WRIGHT-PATTERSON AIR FORCE BASE, Ohio -- More than thirty members of the National Air and Space Intelligence Center and Air Force Research Laboratory spent June 18 – 21 at nearby Tec^Edge in Dayton, Ohio, to learn how to implement innovative practices and ideas across organizational structures.
“This event is a great example of putting innovation to work,” said Col. Jed Cohen, NASIC vice commander. “If we continue to bring together good ideas, enthusiastic volunteers, and the right resources, we can tackle some of our most challenging problems.”

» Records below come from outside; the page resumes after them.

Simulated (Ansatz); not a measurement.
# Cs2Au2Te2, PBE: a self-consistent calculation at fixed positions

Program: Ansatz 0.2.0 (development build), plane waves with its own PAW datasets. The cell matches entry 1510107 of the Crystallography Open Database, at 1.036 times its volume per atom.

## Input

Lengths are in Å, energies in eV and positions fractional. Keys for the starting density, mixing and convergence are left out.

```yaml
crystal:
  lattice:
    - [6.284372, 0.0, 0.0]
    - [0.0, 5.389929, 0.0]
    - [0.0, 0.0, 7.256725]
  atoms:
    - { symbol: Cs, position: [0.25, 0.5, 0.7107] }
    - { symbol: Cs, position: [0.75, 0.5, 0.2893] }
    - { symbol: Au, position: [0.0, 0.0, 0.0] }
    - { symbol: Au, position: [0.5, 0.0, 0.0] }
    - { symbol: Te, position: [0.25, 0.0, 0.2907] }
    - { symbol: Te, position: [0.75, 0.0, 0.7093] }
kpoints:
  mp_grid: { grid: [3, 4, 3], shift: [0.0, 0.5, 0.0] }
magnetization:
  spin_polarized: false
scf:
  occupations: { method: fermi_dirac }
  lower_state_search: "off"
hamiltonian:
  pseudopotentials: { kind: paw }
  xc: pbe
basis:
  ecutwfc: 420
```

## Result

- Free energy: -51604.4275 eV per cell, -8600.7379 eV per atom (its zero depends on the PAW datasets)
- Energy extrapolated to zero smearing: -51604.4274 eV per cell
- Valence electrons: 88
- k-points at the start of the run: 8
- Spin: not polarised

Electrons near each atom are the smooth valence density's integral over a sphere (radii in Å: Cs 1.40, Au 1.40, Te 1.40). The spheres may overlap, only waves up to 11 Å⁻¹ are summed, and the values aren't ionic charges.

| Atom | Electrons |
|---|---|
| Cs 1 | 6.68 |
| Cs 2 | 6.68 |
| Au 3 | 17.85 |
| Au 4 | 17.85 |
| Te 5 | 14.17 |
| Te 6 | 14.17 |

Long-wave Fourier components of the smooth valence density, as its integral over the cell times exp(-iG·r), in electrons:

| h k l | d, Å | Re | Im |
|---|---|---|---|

Led by experts from the University of California Berkeley, in partnership with the National Security Innovation Network, military and civilian participants worked through 16 instructional segments to solve a real-world objective – “How might we ensure information and goal alignment through NASIC and AFRL to improve collaboration and decision making?”
Tackling this problem required a combination of knowledge and skills along with innovative thinking.
“The primary goal of this boot camp was to teach NASIC and AFRL members the design thinking process for problem solving by applying it to real world issues,” said Capt. John Munro, a member of NASIC’s Innovation and Transformation Office.
Attendees said the bootcamp structure gave them freedom to embrace and apply these new methods.
“The most valuable part for me was the constant emphasis on not just learning, but also doing, in order to ingrain the learning process and fully comprehend how difficult it can be to identify the root problem and create innovative, user-centered designs, ” said one attendee.
By the conclusion of the bootcamp, participants had interviewed more than 90 of their coworkers, learned how to apply design thinking and lean launchpad methods, and created seven unique solutions to a wide range of issues. Solutions ranged from assigning experienced guides to new employees to creating new ways to assign priorities by utilizing technology.
“While the problem statement and resulting solutions are important, they are primarily there as a tool for learning,” said Munro. “We really wanted to teach NASIC members new ways of solving problems that they can apply to their normal duties and improve NASIC from the ground up.”
This course was sponsored by the National Security Innovation Network, a Department of Defense organization that funds innovation programs.
“Our mission is to build networks of innovators that generate new solutions to national security problems,” according to Rose Butchart, NSIN program manager. “NSIN and its programs serve to develop a new alliance between defense, academia, and venture communities whose collaboration is imperative in the service of our national security.”
This was the first of several planned events between AFRL, NASIC and NSIN.